Photographer Discovers Thousands of Dinosaur Footprints in National Park

by · Peta Pixel
Photographer Elio Della Ferrera discovered and took the first picture of the dinosaur footprints. | Elio Della Ferrera / PaleoStelvio Archive

A photographer discovered thousands of dinosaur footprints dating back around 210 million years while taking pictures of deer in an Italian national park.

Wildlife photographer Elio Della Ferra stumbled upon one of the oldest and largest known collections of dinosaur footprints in the Stelvio National Park in Northern Italy. The footprints date to the Triassic Period, around 210 million years ago.

According to Italian officials, Della Ferra had set out in September to photograph deer and vultures in Stelvio National Park when he noticed unusual markings on a steep, vertical rock wall nearly 2,000 feet above the nearest road. The site lies between about 7,900 and 9,200 feet above sea level on a north-facing wall that is largely shaded, a factor that made the footprints difficult to detect without a powerful camera lens.

Della Ferra said something strange caught his eye, and he scaled a vertical rock wall with some difficulty to get a closer look. He then spotted the dinosaur footprints stretching hundreds of feet on a vertical mountain wall in the park.

After recognizing the potential significance of the find, Della Ferrera contacted Cristiano Dal Sasso, a palaeontologist of Milan’s Natural History Museum. Dal Sasso then assembled a team of Italian experts to investigate and document the site. Experts say the discovery is notable both for the scale of the tracksite and its location. As many as 20,000 individual footprints have been identified across roughly three miles of rock in an area that was once a prehistoric coastal environment but had not previously produced dinosaur tracks.

“This time reality really surpasses fantasy,” Dal Sasso says in a press release.

The palaeontologist adds that the photographer’s extraordinary discovery is “an immense scientific heritage.”

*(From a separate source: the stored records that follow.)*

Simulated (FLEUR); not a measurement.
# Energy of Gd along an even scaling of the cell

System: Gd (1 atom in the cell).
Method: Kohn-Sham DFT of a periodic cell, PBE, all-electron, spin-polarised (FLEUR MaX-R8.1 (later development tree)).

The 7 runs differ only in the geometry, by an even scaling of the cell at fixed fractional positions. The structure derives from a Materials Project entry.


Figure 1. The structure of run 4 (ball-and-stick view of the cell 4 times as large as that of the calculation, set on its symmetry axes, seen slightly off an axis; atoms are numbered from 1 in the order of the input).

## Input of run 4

Milan’s Natural History Museum has released multiple images of the footprints, now being referred to as the “valley of dinosaurs” on social media. The tracks are believed to have been made by long-necked, bipedal herbivorous dinosaurs up to 33 feet long and weighing as much as four tons, similar to Plateosaurus. During the Triassic Period, between about 250 and 201 million years ago, the rock wall would have been a tidal flat, before later becoming part of the Alpine chain. Some of the footprints measure up to 15.7 inches wide and include visible claw marks. Researchers say the track patterns suggest the dinosaurs moved in groups and at times gathered in circular formations, possibly as a protective behavior.